NBARC Clients

December 2018 Update

Newton-Brookline Asylum Resettlement Committee ( began resettling asylum seekers in March 2017 as the Newton-Brookline cluster of Refugee Immigration Ministry (, an interfaith organization whose goals are to provide support to asylum seekers and to build bridges among communities of different faiths.

As we have reported in the past, asylum is a long and complicated path, and asylum seekers are the most fragile of our immigrant population, as many have suffered traumatic experiences in their home country and cannot return for fear of severe consequences. That is one of the reasons we have chosen to help asylum seekers.

To date, we have worked with or helped several households from Cameroon, Ethiopia, Haiti, Ecuador, Libya, Iraq and Uganda. We most recently welcomed a family from Kenya. We provide to our clients any or all of:

• Financial support to allow the asylum seeker to buy food and other necessities

• Housing through host homes or separate apartment rental

• ESL training from our own volunteers or our partner organizations

• Transportation

• Babysitting

• Job search guidance and job training through Jewish Vocational Services

• Social work and cultural assimilation

• Providing supplemental legal support to clients’ asylum cases

• Household needs such as clothing and furniture

Our volunteers have stepped up repeatedly to provide their time, donation of goods and services and financial support. We are organized and managed by a steering committee that meets at least monthly, sometimes more frequently, to manage the needs of NBARC as well as the needs of our clients. The steering committee now does a substantial amount of vetting of clients, we coordinate services and client needs and try to anticipate other needs of the committee and our clients. Like the asylum process itself, our work is not a clear path.

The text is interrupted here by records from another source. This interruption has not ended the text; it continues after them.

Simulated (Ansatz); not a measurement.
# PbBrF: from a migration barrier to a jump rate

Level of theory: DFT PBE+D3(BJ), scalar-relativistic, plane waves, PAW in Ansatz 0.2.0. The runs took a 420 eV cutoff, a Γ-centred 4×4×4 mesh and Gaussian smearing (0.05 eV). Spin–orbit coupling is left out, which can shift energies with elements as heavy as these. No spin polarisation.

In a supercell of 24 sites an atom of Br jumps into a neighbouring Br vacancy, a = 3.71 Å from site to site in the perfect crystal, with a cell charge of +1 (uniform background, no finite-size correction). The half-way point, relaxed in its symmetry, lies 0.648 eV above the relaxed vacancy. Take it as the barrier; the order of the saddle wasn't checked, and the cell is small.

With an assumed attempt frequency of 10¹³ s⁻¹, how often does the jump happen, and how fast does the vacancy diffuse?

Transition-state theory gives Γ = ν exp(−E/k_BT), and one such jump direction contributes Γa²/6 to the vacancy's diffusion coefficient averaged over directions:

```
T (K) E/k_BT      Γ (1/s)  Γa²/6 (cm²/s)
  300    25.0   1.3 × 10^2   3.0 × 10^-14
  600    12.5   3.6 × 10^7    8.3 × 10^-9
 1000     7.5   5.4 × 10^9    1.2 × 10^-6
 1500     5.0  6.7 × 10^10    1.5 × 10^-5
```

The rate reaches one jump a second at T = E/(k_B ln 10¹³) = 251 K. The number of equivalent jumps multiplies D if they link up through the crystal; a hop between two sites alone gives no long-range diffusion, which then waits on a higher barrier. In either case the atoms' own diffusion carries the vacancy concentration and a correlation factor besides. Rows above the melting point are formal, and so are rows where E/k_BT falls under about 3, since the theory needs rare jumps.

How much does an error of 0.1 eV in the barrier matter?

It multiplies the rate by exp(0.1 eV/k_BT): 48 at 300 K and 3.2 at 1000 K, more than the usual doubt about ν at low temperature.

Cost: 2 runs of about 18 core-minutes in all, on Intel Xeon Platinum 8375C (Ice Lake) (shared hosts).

We recently took on M and her daughter, who came to the US from Kenya in early in 2018. She has joined I.M. in our Brookline apartment and will be able to apply for her working papers in a few months. Her English is excellent and she will begin job training soon at JVS (Jewish Vocational Service) as did I.M. from Cameroon. Our commitment is to provide housing, modest financial support and general humanitarian and cultural support until she finds full time employment. I.M. now has work authorization, has a part time job and is looking for permanent employment. M is an excellent example of an asylum seeker. Her family’s house was burned down after her political party fell out of favor with the principal party in Kenya, and she fled. If we can help M and others like her, we will have made the world an ever-so-slightly better place.

Since 2017, we have raised over $60,000, and if we are to continue to support our two existing clients, I.M. and M, and help future asylum seekers clients, we need to raise additional funds over the next six to twelve months.

If you would like to give, there are several ways to make a tax deductible contribution described in our home page, here.

Thank you for your interest!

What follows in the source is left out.